Throughout A Mercy, Morrison brings up the concept of orphans, referring to many of her characters as such. As a child, Jacob was an orphan, making him especially sympathetic to other people who seem unmoored or lost. Lina and Sorrow are both orphans as well after their respective tragic youths. While Florens is not technically an orphan, she feels abandoned by her mother. When she appears at Widow Ealing’s door, the woman identifies Florens as an orphan, and Florens does not object.
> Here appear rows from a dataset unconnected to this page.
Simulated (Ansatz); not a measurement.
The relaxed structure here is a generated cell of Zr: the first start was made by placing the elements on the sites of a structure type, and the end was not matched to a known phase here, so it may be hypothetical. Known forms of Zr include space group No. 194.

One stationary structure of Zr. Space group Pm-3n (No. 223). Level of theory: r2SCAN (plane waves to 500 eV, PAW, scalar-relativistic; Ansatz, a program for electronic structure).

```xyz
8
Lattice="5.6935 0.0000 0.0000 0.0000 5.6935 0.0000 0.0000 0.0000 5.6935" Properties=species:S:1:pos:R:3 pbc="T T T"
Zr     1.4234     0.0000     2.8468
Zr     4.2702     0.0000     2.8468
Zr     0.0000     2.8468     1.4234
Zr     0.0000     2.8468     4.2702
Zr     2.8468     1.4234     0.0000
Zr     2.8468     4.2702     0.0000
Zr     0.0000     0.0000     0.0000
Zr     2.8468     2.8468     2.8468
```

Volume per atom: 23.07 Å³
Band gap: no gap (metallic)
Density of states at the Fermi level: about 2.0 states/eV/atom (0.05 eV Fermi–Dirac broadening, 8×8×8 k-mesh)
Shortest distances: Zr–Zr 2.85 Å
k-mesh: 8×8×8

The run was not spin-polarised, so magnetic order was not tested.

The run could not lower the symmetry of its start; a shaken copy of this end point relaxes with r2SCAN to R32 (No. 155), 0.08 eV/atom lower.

The preponderance of orphans in the book serves as a thematic counterweight to the discussion of motherhood throughout Morrison’s novel. Moreover, the many orphans in A Mercy emphasize the possibly and necessity of alternative kinds of families. This necessity is the result of the systems of bondage that separate families, the high levels of death in the colonies, and the distance from parents in Europe or the Caribbean. Although orphanage is alienating and marginalizing for the characters who experience it, it also allows characters like Jacob, Lina, and Florens to form new relationships outside of traditional familial ones.
Orphans Quotes in A Mercy
They would forever fence land, ship whole trees to faraway countries, take any woman for quick pleasure, ruin soil, befoul sacred places and worship a dull, unimaginative god…Cut loose from the earth’s soul, they insisted on purchase of its soil, and like all orphans they were insatiable…Lina was not so sure. Based on the way Sir and Mistress tried to run their farm, she knew there were exceptions to the sachem’s revised prophecy.